Monday, 21 August 2006
Caching Performance Notes
There have been some interesting developments in Web caching lately, from a performance perspective; event loops are becoming mainstream, and there are lots of new contenders on the scene.
Fortuitously, I’ve been benchmarking proxies with an eye towards the raw performance of their HTTP stacks (i.e., how well they handle connections and parse headers, serving everything from memory), for work, so that we can select a platform for internal service caching.
In particular, I’ve been looking at the maximum response rate that a device can deliver, how much latency it introduces, and what the effect of overload is on both of those metrics. Additionally, how they handle large numbers of idle persistent connections is very interesting, because of their performance-enhancing effects, especially in an AJAX world (see Caching Web 2.0 for more).
Update: I asked for dual CPU boxes, and was fooled by Xeon HT; all of these tests are on a single CPU. D’oh. Hyper Theading usually gives multi-threaded user apps a 15%-20% boost; I’m going to re-test with truly multiple CPUs (or at least cores) soon. Mea Culpa.
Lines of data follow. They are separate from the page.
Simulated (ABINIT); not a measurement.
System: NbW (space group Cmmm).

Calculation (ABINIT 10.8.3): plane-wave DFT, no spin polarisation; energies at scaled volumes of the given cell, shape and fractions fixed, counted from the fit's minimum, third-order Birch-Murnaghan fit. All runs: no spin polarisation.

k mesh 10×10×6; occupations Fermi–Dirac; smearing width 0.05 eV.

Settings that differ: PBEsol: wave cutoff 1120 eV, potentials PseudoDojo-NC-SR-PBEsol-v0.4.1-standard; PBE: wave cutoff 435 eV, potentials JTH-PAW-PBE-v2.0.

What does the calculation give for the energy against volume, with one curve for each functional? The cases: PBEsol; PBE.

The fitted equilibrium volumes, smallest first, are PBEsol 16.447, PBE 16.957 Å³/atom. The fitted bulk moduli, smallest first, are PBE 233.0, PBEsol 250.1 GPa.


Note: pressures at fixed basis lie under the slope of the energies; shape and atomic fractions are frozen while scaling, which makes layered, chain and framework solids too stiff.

Squid has been around pretty much since the start of the Web, as an outgrowth of the Harvest project. While it’s probably also the most widely deployed caching proxy, it’s been criticised because it doesn’t perform very well. In particular, when it’s overloaded it behaves very badly, increasing the response times as load increases, eventually delaying for multiple seconds and dropping lots of connections.
However, Squid 2.6 was recently released, with support for epoll and kqueue. My testing shows it as being much better-behaved under load; response times are perfectly flat at about 180ms during overload, no matter what the request rate. 2.6 was also able to hold 15,000 persistent connections open without any noticeable change in response rate or latency. Impressive.
Squid 2.6 doesn’t perform quite as well in terms of raw capacity (serving about 7,500 small responses per second, vs. 2.5’s 9,000), but hopefully it’ll get better as the 2.6 line matures.
One thing that still concerns me about Squid is that its capacity drops much more than other proxies do when response sizes get larger.
Overall, Squid is a good workhorse that’s somewhat limited by its age; since it it’s single-process and single-threaded, it can’t take advantage of multiple cores, putting it at a severe disadvantage against threaded servers. Still, it’s very configurable, has good instrumentation, and is a known quantity. Not a bad option.
Apache 2.2’s mod_cache along with mod_proxy make it possible to cobble together a caching intermediary from the venerable (and extremely popular) server. This was highlighted in a recent OSCON presentation, where I’ve heard it was touted as a serious competitor to Squid for gateway caching (a.k.a. reverse proxying).
First, the worker MPM. While raw capacity was good at around 14,000 responses a second and overload behaviour was beautiful, this configuration utterly fell down when I tried holding any significant number of idle persistent connections open.
I think this is because the worker MPM uses a thread per connection, and when you run out of threads, you can’t accept any more connections. That can’t be the whole story, though, because even with Apache configured to have 8,000 threads (spread between a number of processes), it wasn’t happy when more than about 1,000 connections were open.
That’s a big problem, so I next tried the event MPM, in hopes of avoiding this problem. It was better, but still was only able to hold about 11,000 connections open before giving up, and introducing about 100ms of latency as well. Additionally, it had lower overall performance, topping out at about 12,000 responses a second, and was unstable under extreme load.
I was really hopeful about Apache, but until the event MPM comes out of experimental status, it doesn’t seem like a good idea.
Another contender is Varnish, a brand-new multi-threaded gateway project out of Norway. While it’s light on documentation, what’s on the site looks promising; the folks behind it seem to respect the protocols and have good intentions.
I only briefly tested it, and saw it go up to about 10,000 responses/second before taking a serious dive when overloaded, down to less than 1,000, while response times rocketed to more than a second.
Of course, it’s still an alpha project, so it’s definitely one to keep an eye on.
Lighttpd isn’t a caching proxy, it’s a high-performance Web server. However, it does have a proxy module (that’s being actively rewritten for version 1.5) and there has been some interest expressed in writing a caching module for it.
There’s a good reason for that; Lighty (as it’s called) is very, very fast — 19,000 responses/second kind of fast. It handles overload very gracefully, and it doesn’t blink when it has a large number of idle connections open.
In short, Lightly would be an excellent basis for a proxy or gateway cache, if we can get the caching part taken care of. Listen to an interview with Lighty’s primary developer for more.